FriendFeed's Pseudo-ODB

Object database technology has never really taken off in the industry, but it has a lot of valid purposes, and in many scenarios can be very quick and powerful for developers to work with.

Relational databases carry a certain aura of reliability and reusability that make them appealing for businesses. Buying a pre-packaged product (whether it is a database, a reporting engine, an application server, or whatever) has a certain appeal to most businesses; the warm-blanket effect.

Also, there is no ‘object’ database storage standard, so you can’t just slap a pre-packaged reporting framework on top of any object database without having to do some leg-work. This has been the #1 argument I’ve continually heard as to why we needed to use SQL storage formats at every company I have worked. Ironically, the table models become complex and have enough quirks in them that writing scalable queries against them take hours and hours of developer time anyway.

Technology-oriented businesses (especially smaller ones) often have more leverage to ‘tinker’, especially when they are fighting the battle of scalability vs. cost.

While it’s not the first article of it’s kind, I was heartened to see this article over at Friendfeed where they talk about their transition to an object-like storage mechanism (what they call schema-less).

Our datastore stores schema-less bags of properties (e.g., JSON objects or Python dictionaries). The only required property of stored entities is id, a 16-byte UUID. The rest of the entity is opaque as far as the datastore is concerned. We can change the “schema” simply by storing new properties.

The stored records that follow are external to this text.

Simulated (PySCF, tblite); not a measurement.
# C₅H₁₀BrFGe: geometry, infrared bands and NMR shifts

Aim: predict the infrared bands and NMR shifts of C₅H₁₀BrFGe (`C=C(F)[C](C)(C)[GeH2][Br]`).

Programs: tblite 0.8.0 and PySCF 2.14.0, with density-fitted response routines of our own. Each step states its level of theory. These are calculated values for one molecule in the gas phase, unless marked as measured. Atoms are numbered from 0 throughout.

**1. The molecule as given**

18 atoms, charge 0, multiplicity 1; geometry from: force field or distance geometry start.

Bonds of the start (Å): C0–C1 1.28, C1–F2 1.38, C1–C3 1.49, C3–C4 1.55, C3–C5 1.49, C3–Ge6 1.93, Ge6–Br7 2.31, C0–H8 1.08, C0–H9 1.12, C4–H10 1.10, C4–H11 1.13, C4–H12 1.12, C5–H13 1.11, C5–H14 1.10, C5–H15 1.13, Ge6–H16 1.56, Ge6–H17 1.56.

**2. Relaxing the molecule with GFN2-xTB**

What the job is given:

We index data in these entities by storing indexes in separate MySQL tables. If we want to index three properties in each entity, we will have three MySQL tables - one for each index. If we want to stop using an index, we stop writing to that table from our code and, optionally, drop the table from MySQL. If we want a new index, we make a new MySQL table for that index and run a process to asynchronously populate the index without disrupting our live service.

They mention that the primary reason for moving to this style of storage was the cost of doing relational database changes in MySQL (adding/removing indexes most notably) was just becoming too high, and was causing too many production performance issues.

Their format rings similarly to those chosen by Google BigTable and Amazon SimpleDB which both use a ‘schema-less’ property-based storage mechanism.